Re: giving CGI the power to flush a socket

sameer wrote:
> 
> 	Its been discussed here that nph sucks but people want to use
> nph so the cgi can decide when to flush the socket. One idea I had was
> to have the CGI send a SIGUSR2 or something to the parent process,
> when the flush was desired, so that the parent process would have a
> signal handler that would flush at this point.
> 
> 	What do people think? Is this an evil idea?
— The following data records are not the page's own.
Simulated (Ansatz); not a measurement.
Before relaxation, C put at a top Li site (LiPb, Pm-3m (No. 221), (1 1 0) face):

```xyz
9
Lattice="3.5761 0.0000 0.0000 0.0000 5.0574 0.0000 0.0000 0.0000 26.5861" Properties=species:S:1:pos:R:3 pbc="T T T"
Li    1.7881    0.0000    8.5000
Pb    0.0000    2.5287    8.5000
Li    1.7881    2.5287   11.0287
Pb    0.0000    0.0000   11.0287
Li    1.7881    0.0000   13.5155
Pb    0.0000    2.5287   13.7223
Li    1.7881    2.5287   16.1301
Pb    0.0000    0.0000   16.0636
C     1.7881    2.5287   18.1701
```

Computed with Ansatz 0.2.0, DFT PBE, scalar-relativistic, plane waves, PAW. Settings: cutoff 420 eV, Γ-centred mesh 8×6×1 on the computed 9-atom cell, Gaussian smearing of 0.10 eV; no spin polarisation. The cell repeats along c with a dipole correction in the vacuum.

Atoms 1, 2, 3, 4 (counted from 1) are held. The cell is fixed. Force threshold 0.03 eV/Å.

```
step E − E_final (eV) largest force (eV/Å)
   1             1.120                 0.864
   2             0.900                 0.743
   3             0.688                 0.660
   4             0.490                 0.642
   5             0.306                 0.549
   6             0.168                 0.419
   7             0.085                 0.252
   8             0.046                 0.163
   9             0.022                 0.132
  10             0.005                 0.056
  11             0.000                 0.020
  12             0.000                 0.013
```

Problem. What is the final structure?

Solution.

It is an evil idea. The trouble is that signals interrupt system calls, and
there's no way of knowing which one it'll interrupt. Apache does not generally
take sufficient care to handle signal interrupted calls, because the usual
outcome of a signal is to abort the connection, so detailed handling is not
required. There are ways around this on systems which support signal blocking
(older ones don't, I think), but would require extensive reworking of the
code.

Two methods I've mentioned before work:

1. The script sends headers specifying a buffer size and timeout, after which
the buffers are flushed. This is low overhead.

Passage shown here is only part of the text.